Let me be clearer. In many markets Fox affiliates are going to have a hard time justifying collecting 50 cents per subscriber from the cable and satellite systems on top of getting something to subsidize the local broadcast station.

What Fox understands is that with ratings in most primetime hours looking more and more like good cable channel ratings, they can't afford to share ad revenue with affiliates. O&O yes. Affiliates no.

NBC ratings are generally like that also. And ABC is developing problems.

Sure, I'm overstating as are Fox execs. But that doesn't mean the problem isn't serious.

We need a new broadcast TV model. And one of the critical issues is how much do the broadcast stations get to extract directly from our wallets for their owners and for their networks using "the public's airwaves."

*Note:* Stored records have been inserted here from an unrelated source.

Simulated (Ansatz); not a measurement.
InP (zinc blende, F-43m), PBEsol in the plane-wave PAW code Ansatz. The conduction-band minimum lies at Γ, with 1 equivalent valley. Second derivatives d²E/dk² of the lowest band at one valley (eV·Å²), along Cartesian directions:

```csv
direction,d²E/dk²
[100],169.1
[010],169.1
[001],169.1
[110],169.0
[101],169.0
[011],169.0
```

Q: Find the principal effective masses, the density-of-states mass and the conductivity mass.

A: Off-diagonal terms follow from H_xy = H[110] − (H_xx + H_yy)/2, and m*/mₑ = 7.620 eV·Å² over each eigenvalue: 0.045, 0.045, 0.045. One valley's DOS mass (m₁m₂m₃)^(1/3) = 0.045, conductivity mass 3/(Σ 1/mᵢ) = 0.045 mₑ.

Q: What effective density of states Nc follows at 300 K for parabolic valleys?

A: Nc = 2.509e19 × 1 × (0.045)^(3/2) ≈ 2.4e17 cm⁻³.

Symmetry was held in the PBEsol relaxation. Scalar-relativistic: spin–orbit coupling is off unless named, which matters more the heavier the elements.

Frankly I expect the FCC to try to get the most beneficial use from the bandwidth. Most homes have cable or satellite TV carrying hundreds of national and regional channels. Let's pretend we had no local broadcast TV and someone proposed tying up the airwaves for "local" TV channels which would carry 4 hours a day of local programming with the rest of the time filled with national syndicated, national network, and infomercial content.

Would that make sense in most DMA's for more than two English language channels. Or would we say, sorry but put that stuff on cable if you can sell it.

That's why I think we're wasting the airwaves and satellite transponder space on locals. And what's happening is we're being taxed by private companies to keep them afloat with the tacit approval of Congress.

Edited by phrelin, 15 February 2011 - 01:58 AM.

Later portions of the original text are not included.